Lost In Knowing
When it comes to yourself, knowing causes can be a good thing. It can be vital, really. And it is easy to get lost in the investigation, as well. Like so many good ideas, this sword has the proverbial double edge.
As an alcoholic, I looked for causes of my state for a long time, often while drinking, occasionally while sober (or at least not drinking). At one time or another I identified various experiences and people in my past upon whom I could hang… if not blame, then causation. Oh, my problems came from this person and that event.
Well, some of my thinking had some merit. My abusive relationship with an intoxicant did, in a way, spring out of some negative experiences and how I related to them. That last part is the key. How I related to them. The actions were mine, and the actions it took to recover, in the end, had to be mine. I needed help, guidance, and support from others with experience in recovery and from others who loved me or at least cared about me.
But for a long, ugly, drunken time, that ‘how I related to them’ part was something I glossed over, something I willfully ignored. I focused on the events and the people, and on my emotional responses to them. I looked over my past with all of the obsession that I had for drink, parsing and analyzing the events, reliving them, warping the negatives there into gigantic, funhouse mirror images of themselves, and losing all of the good, positive people and events.

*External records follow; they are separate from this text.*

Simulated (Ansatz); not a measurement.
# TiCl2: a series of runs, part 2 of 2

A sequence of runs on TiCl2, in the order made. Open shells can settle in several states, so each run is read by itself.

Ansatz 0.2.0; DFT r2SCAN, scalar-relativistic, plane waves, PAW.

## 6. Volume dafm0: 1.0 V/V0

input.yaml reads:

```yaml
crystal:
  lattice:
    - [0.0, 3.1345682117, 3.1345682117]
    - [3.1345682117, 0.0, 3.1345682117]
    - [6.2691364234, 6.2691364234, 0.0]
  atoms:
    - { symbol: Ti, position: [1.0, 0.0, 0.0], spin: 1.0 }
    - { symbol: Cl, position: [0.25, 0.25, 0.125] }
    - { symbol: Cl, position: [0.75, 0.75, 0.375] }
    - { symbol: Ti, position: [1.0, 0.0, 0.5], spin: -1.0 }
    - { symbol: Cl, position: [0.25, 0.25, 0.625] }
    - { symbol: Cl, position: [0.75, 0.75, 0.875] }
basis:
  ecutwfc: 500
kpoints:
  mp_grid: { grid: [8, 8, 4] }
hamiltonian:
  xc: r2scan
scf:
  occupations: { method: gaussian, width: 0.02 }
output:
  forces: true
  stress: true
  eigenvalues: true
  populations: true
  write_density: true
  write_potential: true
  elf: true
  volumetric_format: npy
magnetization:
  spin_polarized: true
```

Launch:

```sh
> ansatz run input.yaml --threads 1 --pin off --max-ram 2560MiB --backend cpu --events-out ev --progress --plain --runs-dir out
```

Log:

That’s what I mean by being lost in knowing. I took knowing to be an end in itself, and it turned into an endless labyrinth through which I flailed ever more desperately, looking for a way out of my alcoholic life.
Once I accepted that my knowledge was a means rather than an end, that acceptance could guide me to release the obsession with the knowledge itself, to the actions that have given me more than four years of sober, productive life… and perhaps many more, so long as I do not lose myself in knowing again.